AWS Machine Learning Blog

Building algorithmic trading strategies with Amazon SageMaker

Financial institutions invest heavily to automate their decision-making for trading and portfolio management. In the US, the majority of trading volume is generated through algorithmic trading. [1]

With cloud computing, vast amounts of historical data can be processed in real time and fed into sophisticated machine learning (ML) models. This allows market participants to discover and exploit new patterns for trading and asset managers to use ML models to construct better investment portfolios.

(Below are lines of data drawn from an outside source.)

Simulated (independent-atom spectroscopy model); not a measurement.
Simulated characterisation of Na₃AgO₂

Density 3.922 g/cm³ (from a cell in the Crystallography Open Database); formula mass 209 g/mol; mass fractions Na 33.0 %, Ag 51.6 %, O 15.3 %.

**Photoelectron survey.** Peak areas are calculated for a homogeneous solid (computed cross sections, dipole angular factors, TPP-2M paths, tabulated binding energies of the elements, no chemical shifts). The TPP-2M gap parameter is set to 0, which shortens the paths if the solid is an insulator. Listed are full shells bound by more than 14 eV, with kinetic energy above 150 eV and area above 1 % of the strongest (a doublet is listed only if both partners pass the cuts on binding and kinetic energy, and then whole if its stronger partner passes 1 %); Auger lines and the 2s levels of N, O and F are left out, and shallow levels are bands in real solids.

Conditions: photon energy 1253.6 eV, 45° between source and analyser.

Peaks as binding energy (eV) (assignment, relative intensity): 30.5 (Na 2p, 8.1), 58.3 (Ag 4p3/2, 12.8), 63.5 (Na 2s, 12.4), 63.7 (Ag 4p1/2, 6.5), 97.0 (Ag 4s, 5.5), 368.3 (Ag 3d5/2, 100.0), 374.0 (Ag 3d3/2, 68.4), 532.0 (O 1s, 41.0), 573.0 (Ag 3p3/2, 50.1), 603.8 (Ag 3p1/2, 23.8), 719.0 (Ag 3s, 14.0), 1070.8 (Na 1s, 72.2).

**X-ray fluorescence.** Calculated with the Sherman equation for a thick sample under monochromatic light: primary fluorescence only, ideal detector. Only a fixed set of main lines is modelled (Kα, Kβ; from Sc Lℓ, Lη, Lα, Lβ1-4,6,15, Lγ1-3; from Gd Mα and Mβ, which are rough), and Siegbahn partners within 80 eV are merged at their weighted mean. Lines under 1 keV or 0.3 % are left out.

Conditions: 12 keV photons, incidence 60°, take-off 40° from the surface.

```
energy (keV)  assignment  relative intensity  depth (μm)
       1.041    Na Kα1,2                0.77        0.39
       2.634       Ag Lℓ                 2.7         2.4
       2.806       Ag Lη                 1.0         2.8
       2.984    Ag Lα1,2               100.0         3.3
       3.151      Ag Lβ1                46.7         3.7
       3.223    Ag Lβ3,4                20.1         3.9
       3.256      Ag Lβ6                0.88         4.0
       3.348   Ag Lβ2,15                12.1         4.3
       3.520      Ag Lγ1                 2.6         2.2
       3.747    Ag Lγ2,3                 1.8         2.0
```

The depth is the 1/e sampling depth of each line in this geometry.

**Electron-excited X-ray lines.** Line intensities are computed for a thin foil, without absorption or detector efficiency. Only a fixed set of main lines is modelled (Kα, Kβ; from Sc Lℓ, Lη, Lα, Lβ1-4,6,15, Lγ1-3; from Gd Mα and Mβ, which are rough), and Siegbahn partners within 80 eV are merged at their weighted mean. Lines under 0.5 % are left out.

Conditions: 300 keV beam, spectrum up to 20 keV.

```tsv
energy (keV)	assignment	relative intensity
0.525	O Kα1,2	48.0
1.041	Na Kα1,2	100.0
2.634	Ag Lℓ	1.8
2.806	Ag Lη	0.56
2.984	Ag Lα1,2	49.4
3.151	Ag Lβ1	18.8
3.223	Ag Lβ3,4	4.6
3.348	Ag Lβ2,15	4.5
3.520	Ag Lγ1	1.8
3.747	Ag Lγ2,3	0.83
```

In this post, we explain how to use Amazon SageMaker to deploy algorithmic trading strategies using ML models for trade decisions. In the following sections, we go over the high-level concepts. The GitHub repo has the full source code in Python.

Solution overview

The key ingredients for our solution are the following components:

  • SageMaker on-demand notebooks to explore trading strategies and historical market data
  • Training and inference of ML models in a built-in container with Amazon SageMaker
  • Backtrader, an open-source Python framework, for backtesting trading strategies and for writing reusable strategies, indicators, and analyzers

Architecture for building and backtesting of trading strategies

We use Jupyter notebooks as our central interface for exploring and backtesting new trading strategies. Amazon SageMaker allows you to set up Jupyter notebooks and integrate them with AWS CodeCommit to store different versions of strategies and share them with other team members.

Because we want to focus on ML-based strategies, we need a scalable data store, so we use Amazon Simple Storage Service (Amazon S3) to store historical market data, model artifacts, and backtesting results.

For our trading strategies, we create Docker containers that contain the required libraries for backtesting and the strategy itself. These containers follow the SageMaker Docker container structure in order to run them inside of SageMaker along with the ML models. For more information about the structure of SageMaker containers, see Using the SageMaker Training and Inference Toolkits.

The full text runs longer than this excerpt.